Martin is blessed throughout life with mentors that encourage him to pursue certain pathways in order to prosper. Martin, however, has a mind of his own and he forgoes much of what his mentors suggest. As a result of his arrogance and pride he chooses to chart his own course through life. This leads to many great opportunities, for example, working for Humble Oil (Esso) and blazing a trail that was unique to the business and to industry in general. While Martin did not follow the advice of his Texas A&M mentor, John Stark, in getting an MBA after graduation (with his degree in chemical engineering) we can see how an MBA would have benefited him greatly in his projects for his 1st employer, Esso--predominantly because his main projects dealt primarily with investment analysis and market research. However, he was blessed with a great mentor in this job as well, Guy Mallonee.
His assignment at Esso was to find out what the efficacy of advertising really was. Wouldn't that MBA have been helpful now? Trying to put a quantitative answer to a qualitative and indefinable issue was extremely difficult. The challenge was especially difficult because quantitative answers were needed to satisfy Board members nearly all of whom had strong technical backgrounds. Martin goes in to great detail about his projects at Esso and at times it was hard to stay the course. While the details included in the storyline are important to Martin and perhaps his family, it isn't likely that the general reader will care to read all the intimate details of Martin's projects. Although those in the oil and gas industry would likely find Martin's attention to this kind of detail a necessary part of the storyline.

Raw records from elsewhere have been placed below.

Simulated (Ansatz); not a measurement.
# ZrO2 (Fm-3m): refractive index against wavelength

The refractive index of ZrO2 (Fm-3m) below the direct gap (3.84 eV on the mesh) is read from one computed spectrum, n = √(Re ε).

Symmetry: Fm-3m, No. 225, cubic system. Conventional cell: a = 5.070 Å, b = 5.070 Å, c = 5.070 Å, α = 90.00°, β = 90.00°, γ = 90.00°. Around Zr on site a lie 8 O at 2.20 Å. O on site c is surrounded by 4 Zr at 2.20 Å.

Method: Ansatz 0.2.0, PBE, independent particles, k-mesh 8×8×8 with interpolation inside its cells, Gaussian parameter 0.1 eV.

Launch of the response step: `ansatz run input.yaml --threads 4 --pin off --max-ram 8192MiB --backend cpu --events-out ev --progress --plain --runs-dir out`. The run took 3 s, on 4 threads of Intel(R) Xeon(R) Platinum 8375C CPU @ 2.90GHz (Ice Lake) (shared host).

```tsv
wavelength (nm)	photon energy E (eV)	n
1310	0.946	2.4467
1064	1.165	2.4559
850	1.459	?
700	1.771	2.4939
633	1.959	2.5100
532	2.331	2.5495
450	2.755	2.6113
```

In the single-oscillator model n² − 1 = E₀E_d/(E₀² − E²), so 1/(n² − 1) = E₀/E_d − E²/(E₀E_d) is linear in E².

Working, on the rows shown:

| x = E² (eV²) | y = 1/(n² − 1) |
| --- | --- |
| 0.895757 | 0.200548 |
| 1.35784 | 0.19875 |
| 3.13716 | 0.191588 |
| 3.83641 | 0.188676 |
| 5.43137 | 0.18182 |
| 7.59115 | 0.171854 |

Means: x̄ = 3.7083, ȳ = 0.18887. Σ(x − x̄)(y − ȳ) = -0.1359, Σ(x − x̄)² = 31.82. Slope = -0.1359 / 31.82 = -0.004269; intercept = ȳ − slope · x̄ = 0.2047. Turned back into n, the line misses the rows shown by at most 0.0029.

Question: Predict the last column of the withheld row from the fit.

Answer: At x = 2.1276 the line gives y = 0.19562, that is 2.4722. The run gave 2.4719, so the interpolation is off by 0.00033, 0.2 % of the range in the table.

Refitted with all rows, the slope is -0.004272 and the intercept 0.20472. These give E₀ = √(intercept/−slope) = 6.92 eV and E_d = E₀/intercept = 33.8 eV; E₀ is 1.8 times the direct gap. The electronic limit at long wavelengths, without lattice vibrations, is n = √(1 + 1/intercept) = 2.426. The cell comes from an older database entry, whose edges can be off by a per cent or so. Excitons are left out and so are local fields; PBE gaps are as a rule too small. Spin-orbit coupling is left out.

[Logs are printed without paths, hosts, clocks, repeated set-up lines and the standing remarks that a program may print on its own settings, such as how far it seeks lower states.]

We realize that putting a value on the worth of advertising is a thorny issue for any company; it is especially true for a company focused on engineering, geology, and other hard sciences; with little desire to worry about the need to advertise their product. So we can readily see this Esso project was plowing totally new ground, and undertaking a huge departure from past industry practices. The end result of this project was Car Care Centers, a destination not for gasoline only but a one-place stop for your entire automobile needs. While this project was initially successful we no longer see these car centers as the changing market has created a different way to service your cars. The success of Martin's projects tended to develop his arrogance and he was now ready for a different job, although he tells us Esso was the best employer he ever had.
Meeting his 3rd mentor, Jack Andresen, on an airplane trip, he is offered a job from Andresen that will forever change Martin's life. His drinking will increase and he will be eaten alive by his decision to accept Andresen's offer to work in New York amongst the Wall Street gang. While Martin's previous mentors had sheltered and protected him, Jack is a totally different kind of mentor--the kind that shows you what NOT to do. Martin grew to disrespect, even to detest Jack, thoroughly repulsed by his dishonesty. Martin also starting ramping up on his bouts of drinking, eventually losing his 1st wife and kids to the bottle and to his total immersion in his job, leaving little quality time for them. He only stayed with his employer and mentor Jack Andresen for 2 years and the lessons that he learned and shares with us are insightful and worth reviewing.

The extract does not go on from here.